So the other day I discussed dealing with some of the bigger issues, in order to start fixing and resolving the smaller issues. The 2 main things that I am up against are T and M, both have their own set of problems and each one is going to be incredibly difficult to try to deal with and solve. 
First M, you see M is the more threatening presence in my life right now. M is the one that I'm likely to run into going about my daily life, shopping, working, days out locally with the kids, M is the one that lives locally, the one that I live in fear of running into on a daily basis. I just don't remember what actually happened with M, you see, I'd been drinking (back to those bad choices we make!) I wasn't even sure where I was when I woke up that night, I wasn't sure what was happening at first, and even when I realised someone was having sex with me, I couldn't make my body or my brain work the way I needed to, I didn't even know who it was until he spoke and I recognised his voice. I have spent many years questioning if this was even rape? For all I knew I could have consented but had no memory of that part. Having read up in books and online, it is classed as rape if a person is too intoxicated to be deemed capable of consenting to sex. So the answer I was looking for, was yes, M raped me, whether I said yes or not, I was incapable of making that decision for myself at that moment in time. If I had the opportunity I never would have slept with M, it would have just been too weird as we'd grown up together and I just didn't think of him like that, I never had. 
You could call T a less threatening presence in my life, he moved away from the area many years ago, the chances of me running into him in Asda are pretty remote to say the least. Our paths had not crossed for several years and were not likely to cross at any point in the near future. However, despite this, the psychological damage that T caused cuts far deeper than I ever imagined it would. The betrayal on so many levels affected me far more than I first realised. 
T and I were super close, he was someone I could talk too, he knew I'd been raped, he'd held me as I cried, comforted me and reassured me, he made me feel safe and could make everything ok when he wrapped his arms around me. Sunday mornings before church and after church we were often found curled up watching episodes of Red Dwarf together, I trusted T completely, that line between friendship and more often blurred, lines were crossed, but I was so comfortable with him. I think that's what hurts so much, I'd have been with him, he only had to say the word and I'd have crossed that line with him because I held him on a pedestal. 
There were a few months when I was in a relationship with someone else and T liked to poke fun at that relationship, but despite my feelings for T, during that time I'd have never done anything to spoil things in my current situation. When we broke up I was heartbroken, and T was the one with open arms, comforting, safe and secure. On that particular day were were messing around, talking, joking, playing that stupid game that required someone to admit they were nervous - we'd played it so many times before, I had every faith that I was safe with T, he'd never given me a reason to doubt him yet. But somehow that day ended up different because he didn't stop when I asked, and my protests and giggles were soon stopped dead when I realised what was happening. I switched off, turned my focus everywhere but there, I watched the church out of the window, questioned the morals of a God who allowed people to hurt like this. My soul was being torn to shreds, I'd never be able to repair this, and I had no idea where or how to even begin. 

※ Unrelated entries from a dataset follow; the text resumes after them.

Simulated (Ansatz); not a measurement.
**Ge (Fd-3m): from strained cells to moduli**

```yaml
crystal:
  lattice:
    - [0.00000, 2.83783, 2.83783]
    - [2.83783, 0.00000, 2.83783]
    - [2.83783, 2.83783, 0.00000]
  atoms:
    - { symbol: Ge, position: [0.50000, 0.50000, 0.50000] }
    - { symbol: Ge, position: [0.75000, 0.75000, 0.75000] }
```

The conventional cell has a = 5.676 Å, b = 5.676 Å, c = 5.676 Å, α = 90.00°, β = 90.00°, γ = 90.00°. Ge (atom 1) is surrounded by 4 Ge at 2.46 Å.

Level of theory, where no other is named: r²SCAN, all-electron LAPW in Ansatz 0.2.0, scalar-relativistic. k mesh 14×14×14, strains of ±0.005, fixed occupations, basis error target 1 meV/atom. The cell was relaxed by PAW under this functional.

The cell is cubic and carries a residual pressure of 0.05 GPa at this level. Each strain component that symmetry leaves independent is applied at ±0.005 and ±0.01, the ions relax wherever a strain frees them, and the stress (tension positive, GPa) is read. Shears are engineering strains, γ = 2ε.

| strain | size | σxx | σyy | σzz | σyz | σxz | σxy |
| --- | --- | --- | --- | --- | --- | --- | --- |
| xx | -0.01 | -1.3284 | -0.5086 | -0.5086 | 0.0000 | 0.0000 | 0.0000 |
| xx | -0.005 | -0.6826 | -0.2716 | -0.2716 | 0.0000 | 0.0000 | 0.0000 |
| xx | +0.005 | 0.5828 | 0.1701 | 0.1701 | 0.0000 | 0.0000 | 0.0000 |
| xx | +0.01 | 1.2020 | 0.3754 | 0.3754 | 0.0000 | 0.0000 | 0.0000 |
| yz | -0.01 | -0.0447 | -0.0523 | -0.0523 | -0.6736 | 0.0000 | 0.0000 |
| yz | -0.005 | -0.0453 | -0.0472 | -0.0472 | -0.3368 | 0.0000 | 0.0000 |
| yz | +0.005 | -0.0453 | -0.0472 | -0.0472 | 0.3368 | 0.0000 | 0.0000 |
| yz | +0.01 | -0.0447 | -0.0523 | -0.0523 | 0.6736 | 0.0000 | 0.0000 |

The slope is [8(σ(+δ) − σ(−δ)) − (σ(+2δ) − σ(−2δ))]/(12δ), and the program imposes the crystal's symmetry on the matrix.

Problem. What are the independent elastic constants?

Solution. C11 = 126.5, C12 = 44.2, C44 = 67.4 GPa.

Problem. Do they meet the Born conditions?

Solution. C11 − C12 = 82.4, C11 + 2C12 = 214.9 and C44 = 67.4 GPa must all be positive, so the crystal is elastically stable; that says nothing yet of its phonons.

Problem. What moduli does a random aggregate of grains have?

How do you try to rebuild your trust when it's been shattered into so many pieces? When you've used your judgement to figure out who it is safe to trust, and then it turns out that you couldn't have been more wrong, you suddenly begin to question everything, even years later, every time you need to trust your instincts, you start questioning your judgement, always turning back to T. I thought I could trust T but look how wrong I was, how can I be sure that I can trust this person? The psychological effects of this betrayal of trust wreak havoc upon your life. You no longer have any logical concept of who is safe to trust, who poses a threat and might hurt you? 
If you combine the damage caused by T, with the damage caused by M, all you have is a shadow, that's all that remained. A tiny whisp of my former self, I did everything I could to fade into the background from then on, choosing to blend in rather than stand out.